Stormpot object pool

560 views
Skip to first unread message

Chris Vest

unread,
Sep 7, 2015, 6:12:36 PM9/7/15
to mechanica...@googlegroups.com
Hi,

There has occasionally been some discussion about object pooling on this list, and since I just released a new version of my object pooling library, I thought I’d share a few details about the design for those who might find it interesting.

First off, the release notes are here, and include benchmark results that shows it doing over 2 billion claim+release operations per second on a 64 core box: https://medium.com/@chrisvest/released-stormpot-2-4-eeab4aec86d0

Stormpot is what I would call a “general purpose” pool, so it assumes concurrent access from an unknown number of threads. This is shared, mutable memory concurrency, so to get performance you have to avoid contention and coherence traffic as much as possible. Perhaps it then seems ironic that, since Stormpot pools are always bounded and the claim method is a blocking operation, the foundation for the design is the BlockingQueue. These things are pretty slow, but I get performance back by adding a fast-path on top and playing a few tricks.

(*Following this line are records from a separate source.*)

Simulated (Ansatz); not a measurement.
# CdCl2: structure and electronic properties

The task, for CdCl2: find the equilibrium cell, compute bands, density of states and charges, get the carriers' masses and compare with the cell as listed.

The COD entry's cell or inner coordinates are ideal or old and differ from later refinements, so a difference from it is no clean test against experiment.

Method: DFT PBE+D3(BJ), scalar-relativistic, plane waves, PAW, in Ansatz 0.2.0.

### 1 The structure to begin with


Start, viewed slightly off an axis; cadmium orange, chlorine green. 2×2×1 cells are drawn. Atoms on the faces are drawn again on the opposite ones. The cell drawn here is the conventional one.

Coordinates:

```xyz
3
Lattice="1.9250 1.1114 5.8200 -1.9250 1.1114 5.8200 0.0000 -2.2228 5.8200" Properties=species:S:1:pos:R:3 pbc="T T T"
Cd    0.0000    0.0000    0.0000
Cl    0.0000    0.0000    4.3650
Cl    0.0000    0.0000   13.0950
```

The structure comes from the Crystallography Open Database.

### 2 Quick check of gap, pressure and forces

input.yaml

The first trick is putting a ThreadLocal cache in front of the queue. A thread that wants to claim an object will now first try to claim the object in the thread local cache, which will contain the previous object claimed by that thread, if any. The claimed/free state of an object can now no longer be implied by the queue and has to be contained in the objects themselves, but at least contention spreads out and, if there are enough to go around, each thread will get a dedicated object.

The second trick is padding the claimed/free state in the objects, to avoid false sharing. At least in benchmarks, these objects are very likely to be allocated close together, and thus share cache lines. I use the class-inheritance-of-unused-fields trick to make sure that the hot state of the objects end up on separate cache lines, assuming cache lines are 64 bytes.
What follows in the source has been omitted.